Stories and Fragments of Violence: The Necessity of Rethinking the State
From the Series: The Central African Republic (CAR) in a Hot Spot
From the Series: The Central African Republic (CAR) in a Hot Spot
Since December 5, 2013, images of death and violence have traveled from Bangui through the media of the world, from the official media to social networks. This wave of violence is sometimes presented with a degree of cynicism as a largely predictable result of local political neglect or else from a perspective that naturalizes its origin in an uncivilized “other.” These new images of the violence are problematic for several reasons. First, violence has long been a feature of daily life in the Central African Republic. Second, these images of violence, mostly produced by journalists embedded with the French army, have dominated the headlines and reflections about the CAR situation. Those images and fragments of violence produce the Central African as cultural “other” while also producing and reproducing the distinction between Christian and Muslim, thereby adding more fuel to the fire. The urgent problem that emerges from the CAR situation today is, how can we think about an end to the violence in a context where structural violence (poverty, unemployment) and lack of future prospects blow on the embers of revenge?
It is difficult to establish a clear history of the origins of the violence that these images and accounts call us to witness. In this context it is necessary to accept the fragmented nature of the story but not to naturalize it. To face these fragments of violence, and sometimes death, can open up reflection on political and anthropological possibilities beyond humanitarian/military action.

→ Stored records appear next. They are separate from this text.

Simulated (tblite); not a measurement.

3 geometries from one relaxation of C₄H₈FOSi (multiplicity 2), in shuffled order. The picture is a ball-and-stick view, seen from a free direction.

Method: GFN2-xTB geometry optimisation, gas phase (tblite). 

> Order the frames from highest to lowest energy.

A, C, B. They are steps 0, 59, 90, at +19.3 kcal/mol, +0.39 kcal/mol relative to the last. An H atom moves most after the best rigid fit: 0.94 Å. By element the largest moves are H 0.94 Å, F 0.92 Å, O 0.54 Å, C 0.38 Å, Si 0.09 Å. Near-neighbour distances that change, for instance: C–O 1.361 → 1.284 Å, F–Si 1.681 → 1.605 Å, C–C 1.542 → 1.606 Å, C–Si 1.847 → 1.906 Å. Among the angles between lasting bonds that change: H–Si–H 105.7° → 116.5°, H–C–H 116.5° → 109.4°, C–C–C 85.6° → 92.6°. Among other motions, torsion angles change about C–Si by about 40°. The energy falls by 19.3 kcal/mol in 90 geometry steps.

Several fragments of violence have struck me. Firstly, there is the man waving the foot of a supposed Seleka member. The new President of the Central African Republic, Catherine Samba Panza, had prioritized the reconstruction of CAR’s army. The new recruits of the CAR army gathered in front of the president, who gave a speech. Anti-balaka were numerous. After the president’s departure, a man was accused of being a Seleka spy. He was killed. Future CAR soldiers cut his body and then waved the fragments.
This procedure of death sentence by naming has been reported to me by many people. Such stories abound on social networks. Some who had been targeted survived and told their story. Improbable and exceptional circumstances of survival paradoxically often end in a renewed profession of faith. Images of improvised death also circulate on YouTube. A man was held by two men with machetes while another films with his phone. The captured man says in Sango, “Ala zia mbi, ita,” (“Leave me, my brothers”). He does not attempt to escape. Uncertain and nervous, his executioners hit him with sporadic blows. One after another. The man repeats quietly, “My brothers, leave me.” The scene lasts for minutes. At each stroke the man does not cry, he simply sighs until he falls to the ground and puts his forearm over his eyes.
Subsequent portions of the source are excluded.